Shigeto No Better Time Than Now

[Ghostly; 2013]

Styles: lounge, jazz fusion, techno, bonsai
Others: Flying Lotus, Thundercat, Return to Forever

No better time than now. Strong words, especially coming from Zach Saginaw, the Detroit-based percussionist and producer behind Shigeto. After all, it’s hard to forget that Shigeto’s last album — 2012’s aptly-titled Lineage — took as its cover art a 1916 photograph of Saginaw’s ancestral home in pre-war Hiroshima. The choice of image was poetic: a ghostly peek back in time to a moment untouched by the war, by the internment camps, by the bomb. And indeed, these seem to be the subjects that most preoccupy Shigeto’s earlier work. But that was 2012. Welcome to 2013. And there is no better time than now.

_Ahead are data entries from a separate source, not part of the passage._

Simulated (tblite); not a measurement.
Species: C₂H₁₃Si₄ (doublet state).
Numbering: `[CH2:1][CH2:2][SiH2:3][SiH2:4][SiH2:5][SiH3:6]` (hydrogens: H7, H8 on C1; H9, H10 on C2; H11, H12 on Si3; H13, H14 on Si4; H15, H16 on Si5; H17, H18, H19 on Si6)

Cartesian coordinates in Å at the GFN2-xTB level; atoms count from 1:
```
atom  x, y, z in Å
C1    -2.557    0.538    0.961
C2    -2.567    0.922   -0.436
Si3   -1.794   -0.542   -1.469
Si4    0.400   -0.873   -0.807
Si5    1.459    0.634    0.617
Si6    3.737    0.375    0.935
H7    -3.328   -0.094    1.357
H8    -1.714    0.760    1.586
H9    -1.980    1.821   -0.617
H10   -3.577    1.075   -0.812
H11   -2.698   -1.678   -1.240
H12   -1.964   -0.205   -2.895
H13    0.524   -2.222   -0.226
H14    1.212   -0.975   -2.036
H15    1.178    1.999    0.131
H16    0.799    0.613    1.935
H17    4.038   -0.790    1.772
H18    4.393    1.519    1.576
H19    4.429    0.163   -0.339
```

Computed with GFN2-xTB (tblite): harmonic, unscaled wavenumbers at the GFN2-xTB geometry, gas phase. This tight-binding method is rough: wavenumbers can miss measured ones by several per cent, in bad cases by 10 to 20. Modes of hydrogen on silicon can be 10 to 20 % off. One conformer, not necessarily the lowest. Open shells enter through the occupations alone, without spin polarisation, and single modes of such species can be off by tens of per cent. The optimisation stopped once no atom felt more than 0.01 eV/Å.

What happened to Saginaw in the intervening year? Well, life it seems. The press material for No Better Time Than Now has been intent on framing the album within the narrative of a transformative year for the artist, a year punctuated with non-stop touring, the end of a relationship, and a fateful move back home from Brooklyn to Detroit. But forget all the pretext. What makes this album so remarkable is how little bearing this narrative — or indeed any narrative — seems to have on the music itself. This isn’t an album about a year in the life of Zach Saginaw. It isn’t about his previous work as Shigeto, some sort of climactic chapter in an artistic Bildungsroman. This is an album about the present. No exposition. No climax. Only a singular, glorious now.

How so? Simply put, there is an immediacy to No Better Time Than Now that few recent albums can match. It is a stunningly gorgeous, self-contained sonic universe that softly unfolds and neatly resolves itself. Opener “First Saturn Return” sets the mood from the opening moments, softly building up to a simple, unbearably lush climax. “Detroit Part 1” only builds from here, layering and layering waves of rich sound into increasingly complex rhythms and patterns, intersecting, diffusing, intertwining in an astonishing network of choreographed noise. And the album only continues to evolve. In the hands of a lesser musician, the result would have been exhausting. In Saginaw’s, it is nothing short of effortless.

Indeed, like a masterfully carved piece of woodwork, every facet of this record has been lovingly molded such that, when all’s said and done, the finished product looks completely natural. As if it grew out the ground fully formed, with Saginaw simply nurturing it on its way. There are times when the music becomes so intricate, so nuanced that the hands of the artist disappear altogether. As if the music could not have occurred in any other way. All you can do is sit back and say, “it is simply thus.”

But no art occurs in a vacuum, and No Better Time Than Now offers some hints to possible influences. The jazz-infused zen-futurism of Los Angeles-era Flying Lotus immediately comes to mind, and more than a few tracks — including the heart-rending album standout, “Miss U” — seem to recall the dulcet synthesized tones of Return to Forever. And then there are the obvious traces of Saginaw’s Detroit techno roots. Pulsing beats, clanging metalwork. And yet, Saginaw molds these sounds so fluidly that the seams never show. This is a Shigeto piece from start to finish. And it is truly something to behold.

No better time than now? Perhaps. But I have a feeling it gets even better from here.